Item 3. | Source and Amount of Funds or Other Consideration. |
Item 3 of the Schedule 13D is hereby amended and supplemented as follows:
The information set forth in Item 4 below with respect to the Second Amended and Restated Loan Agreement, the Call Option Units and the Third Amended and Restated Loan Agreement (each, as defined below) is incorporated herein by reference.
On November 28, 2023, pursuant to the Subscription Agreement, ATAI AG subscribed for an additional 750 Units for additional aggregate proceeds of $750,000 on the same terms. ATAI AG used working capital to fund purchases of the additional 750 Units.
Item 4. | Purpose of Transaction. |
Item 4 of the Schedule 13D is hereby amended and supplemented as follows:
Second Amended and Restated Loan Agreement
On September 30, 2023, the Issuer entered into an amendment (the “Second Amended and Restated Loan Agreement”) to the Amended and Restated Loan Agreement dated as of September 14, 2021 (as amended, the “Loan Agreement”) between IntelGenx Corp., as borrower, and ATAI AG, as lender, which, among other things, provided ATAI AG the ability to convert the $8,500,000 principal amount and accrued interest outstanding under the Loan Agreement into up to 56,435,098 shares of Common Stock at a price of $0.185 per share (the “Conversion Feature”). The TSX approved the Conversion Feature on October 6, 2023, and the necessary Shareholder Approvals were obtained on November 28, 2023.

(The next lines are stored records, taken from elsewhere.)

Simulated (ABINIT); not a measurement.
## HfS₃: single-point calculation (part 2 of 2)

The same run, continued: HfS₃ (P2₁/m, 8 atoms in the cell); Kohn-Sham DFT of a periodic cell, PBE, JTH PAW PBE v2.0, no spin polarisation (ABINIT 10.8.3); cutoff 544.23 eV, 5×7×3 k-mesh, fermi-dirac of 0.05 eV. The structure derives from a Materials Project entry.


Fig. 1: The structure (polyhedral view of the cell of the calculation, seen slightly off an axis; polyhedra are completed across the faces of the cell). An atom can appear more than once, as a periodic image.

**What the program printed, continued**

Subscription Agreement Amendment
On September 30, 2023, the Issuer and ATAI AG entered into an amendment (the “Subscription Agreement Amendment”) to the Subscription Agreement, pursuant to which ATAI AG was provided with the right (the “Call Option”) to purchase up to an additional 7,401 Units (the “Call Option Units”) at any time prior to August 31, 2026. The Call Option Units, to the extent ATAI AG exercises the Call Option in whole or in part, will be issued on the same terms as the Units issued in the Offering, including with respect to the Conversion Price, maturity date, interest rate, and the number of Warrants issued in connection therewith. The Subscription Agreement Amendment provides that the issuance of any Call Option Units will result in a corresponding reduction in ATAI AG’s remaining purchase right pursuant to the Amended and Restated Securities Purchase Agreement, dated May 14, 2021 (the “2021 Securities Purchase Agreement”), with such right to be reduced by the number of shares of Common Stock issuable upon the conversion of the principal amount outstanding under such issued Call Option Units.